The basic limitation I see with this is a complete write cache flush is not close to optimal on sufficiently intelligent devices. That is where I/O threads come in. The complaint is made that a write barrier makes it difficult to re-order write requests in the block subsystem. There is an easy solution to that: make the write barrier only apply to one I/O thread.
Then the block layer can reorder requests arbitrarily as long as the I/O thread specific ordering constraints are met. And when a thread specific write barrier needs to be issued to a lower level device, it can be translated to a device level write barrier instead of issuing a full write cache flush, without impairing the higher level block reordering at all.
In addition, intelligent I/O thread supporting block devices could use the I/O thread specific barrier operation to order just the requests on that I/O thread instead of flushing its entire write cache. iSCSI theoretically supports this now if you map I/O threads to connections (initiator target nexuses), although the SCSI architectural model doesn't seem to be designed to do it that way.
However (with proper kernel support) a block layer protocol such as that used by DRBD could presumably easily be adapted to support I/O thread specific barrier operations, allowing the remote device to maintain a much larger write cache, one that doesn't need to be flushed every time a process calls fsync, or even forced to order all its block operations to satisfy the ordering constraints of just one I/O thread. Provided there was a way to flush the cache for just one I/O thread, or (even better) be notified when the writes prior to an I/O thread specific barrier had completed, such support would reduce fsync latency on a busy device dramatically.
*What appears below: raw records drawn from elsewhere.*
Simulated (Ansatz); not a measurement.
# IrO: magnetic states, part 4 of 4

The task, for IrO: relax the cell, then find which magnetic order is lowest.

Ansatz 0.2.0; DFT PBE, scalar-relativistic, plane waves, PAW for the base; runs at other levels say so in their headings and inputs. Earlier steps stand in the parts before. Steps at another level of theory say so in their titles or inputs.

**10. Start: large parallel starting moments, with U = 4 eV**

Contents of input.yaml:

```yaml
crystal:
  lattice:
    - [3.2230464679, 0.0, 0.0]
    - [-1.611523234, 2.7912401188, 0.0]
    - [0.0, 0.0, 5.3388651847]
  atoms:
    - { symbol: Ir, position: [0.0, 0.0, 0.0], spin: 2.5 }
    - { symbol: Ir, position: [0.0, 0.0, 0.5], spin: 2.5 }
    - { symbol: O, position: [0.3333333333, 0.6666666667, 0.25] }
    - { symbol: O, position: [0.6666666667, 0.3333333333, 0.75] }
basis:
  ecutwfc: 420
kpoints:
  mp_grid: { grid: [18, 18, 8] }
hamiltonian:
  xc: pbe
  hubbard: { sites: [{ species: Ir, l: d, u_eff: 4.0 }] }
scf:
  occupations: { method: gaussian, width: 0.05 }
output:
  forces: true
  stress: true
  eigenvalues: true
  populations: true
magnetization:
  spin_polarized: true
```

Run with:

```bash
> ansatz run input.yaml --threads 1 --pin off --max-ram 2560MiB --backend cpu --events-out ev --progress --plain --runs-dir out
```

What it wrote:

It is not as if one was writing a distributed database protocol he would request a remote database node to flush every dirty block in its cache to ensure a commit. Rather a request would be sent to commit just the ones associated with a certain transaction. I don't see why a distributed block device should be any different, and I/O threads are a simple way of making that happen. I/O threads or something like them are the future of block devices. A full write cache flush makes the BKL look like an exercise in efficiency.